It should prompt us to rethink our overall pollution-battling strategy and revamp our development philosophy so that environmental considerations become an integral part of economic development decision-making.
While China has rapidly shaken off general poverty in the past three decades through economic reforms and opening-up, it has been facing increasingly serious environmental problems.
The smothering smog in many parts of the country in recent months has made the headlines. But severe water pollution, ecological degradation and polluted soil, are also problems that demand immediate and effective solutions.
That the authorities have become more conscious of the situation is undeniable, and they have never ceased to introduce measures to reduce the effect of environment damage.
But as a manufacturing-based economy, China must tackle the problem through making its economic growth less dependent on sectors that are heavily polluting.
For example, China each year exports large numbers of textile, chemical and metallurgical products. But these sectors are also pollution-intensive, meaning China has to shoulder the environmental costs while providing low-priced quality products for the global market.
Behind the unbalanced cost-benefit sharing scenario, ostensibly, is the low environmental standards and loose implementation of environmental protection rules.
At the root is the GDP-oriented mentality that puts economic growth above all.

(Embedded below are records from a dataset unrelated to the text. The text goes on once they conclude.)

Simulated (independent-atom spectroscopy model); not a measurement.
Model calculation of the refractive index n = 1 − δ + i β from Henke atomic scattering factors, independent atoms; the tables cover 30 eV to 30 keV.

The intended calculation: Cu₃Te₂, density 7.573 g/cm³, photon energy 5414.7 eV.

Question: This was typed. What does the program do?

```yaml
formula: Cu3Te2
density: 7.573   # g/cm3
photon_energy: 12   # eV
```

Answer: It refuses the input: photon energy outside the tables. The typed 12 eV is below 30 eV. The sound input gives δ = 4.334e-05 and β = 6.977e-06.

The central authorities have put forward the idea of economic restructuring in recent years, which rightly seeks a balance among growth, the environment and sustainability. But it is yet to be embraced by all government departments and officials.
It is time the nation made the hard but necessary choice to seek a better environment at the cost of economic growth.
In reality, it will be an insurmountable challenge for local officials to make that choice unless the flawed performance assessment system, which remains centered on growth figures, is reformed to include environmental soundness.